Illustration: Aïda Amer/Axios
Tech companies that entered the 2020 election season hoping to stay out of politics find themselves more embroiled in partisan conflict than ever on Election Day.
Driving the news: Twitter and Facebook have scrambled to make late changes in complex misinformation policies — intended to dampen candidates' premature claims of victory — as they face a barrage of complaints and censorship charges from President Trump and his camp.
The big picture: Companies know that their platforms are where misinformation and rumor are likely to spread on election night, and they're bracing for impact.
- Twitter on Monday named seven outlets it will lean on to help it determine whether a race is officially called.
- Facebook hours later revealed details of its own slate of sources for election results.
- Both platforms say they will hide or label posts from candidates or anyone else claiming or reporting victory that don't rely on calls made from those authoritative sources.
- As Axios has reported, President Trump is expected to claim victory if his camp feels he has a wide margin in enough states, even if mail-in ballots are still being counted.
Tech's efforts extend beyond Facebook and Twitter.
- TikTok last week added Election Day resources and live results from the AP to its election guide.

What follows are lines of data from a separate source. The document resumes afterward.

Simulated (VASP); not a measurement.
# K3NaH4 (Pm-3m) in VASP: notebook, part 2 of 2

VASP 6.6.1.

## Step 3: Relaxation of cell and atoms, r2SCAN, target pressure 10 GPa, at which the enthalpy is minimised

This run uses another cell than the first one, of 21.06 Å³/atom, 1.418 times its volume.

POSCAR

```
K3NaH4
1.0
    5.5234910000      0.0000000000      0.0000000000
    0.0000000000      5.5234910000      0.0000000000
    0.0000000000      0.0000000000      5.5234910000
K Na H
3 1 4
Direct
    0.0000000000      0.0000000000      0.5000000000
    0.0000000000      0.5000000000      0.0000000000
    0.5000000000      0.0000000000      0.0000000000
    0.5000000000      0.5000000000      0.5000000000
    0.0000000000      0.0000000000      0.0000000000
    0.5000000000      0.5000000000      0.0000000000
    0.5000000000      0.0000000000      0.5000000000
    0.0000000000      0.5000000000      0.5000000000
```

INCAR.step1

- Snapchat has taken perhaps the most aggressive stance in tech, promising to take down any unverified premature election calls, as well as any election-related misinformation.
Where it stands: In prior elections, tech companies were happy to represent themselves as tools for both parties, offering their services, helping get out the vote and assisting with targeted advertising.
- That attempt at cordial civic engagement got scrambled after 2016, as it became clear that online platforms had been exploited to influence that year's election.
- That angered Democrats. But then the companies' efforts to prevent a repeat made them a target for Republicans, who said their crackdowns on misinformation and inauthentic activity were just anti-conservative censorship in disguise.
This year, many tech companies sought to distance themselves from politics.
- Twitter, LinkedIn, Pinterest, Spotify and others banned political ads altogether, while Google limited their targeting capabilities.
- Facebook, Twitter, Google, Microsoft and other firms throttled back their presence at the 2020 political conventions compared to prior years.
- TikTok, whose enviable algorithm keeps tight control over what videos get served up, has tried to keep contentious political battles from reaching its users.
Yes, but: None of those moves have kept politics at bay.
- Each party ended up charging tech companies with being pawns for the other side: Republicans denounced ad bans and limits as censorship, while Democrats decried the spread of conspiracy theories and disinformation online.
- TikTok's attempt to become a politics-free entertainment zone has bumped up against widely reported efforts by political operatives and others to bring partisan conversations to the platform. And the company's new election resources could drag it into future political battles, particular if there's a contested outcome.
The ad market is what made tech a political lightning rod. Even with some platforms banning political advertising, candidates have funneled more political ad dollars into online advertising this election than ever before.
- Facebook and Google dismiss political ad revenue as being a small part of their business.
- Speaking to investors last week, Facebook COO Sheryl Sandberg said political and government ad revenue was a single-digit percentage of the company's total ad revenue last quarter.
- But it's still a substantial chunk of U.S. political spending.
By the numbers: More than $1.4 billion has been spent on political and issue ads on Google and Facebook so far this election, per Advertising Analytics, nearly a fifth of the roughly $7.7 billion spent on all 2020 political advertising.
- Donald Trump's campaign has spent more than $260 million on Google and Facebook ads this year. Joe Biden's has spent more than $180 million.
Between the lines: While Facebook and Google say news traffic only makes up a small amount of what's searched for and shared on their platforms, Pew Research Center data finds that about 20% of U.S. adults rely primarily on social media for political news. That number jumps to nearly 50% for those ages 18-29.
The bottom line: That big role as an information source gives parties, public officials and candidates an incentive to draw tech companies into political fights: The battles help them nudge the companies' policies in a digital version of working the refs.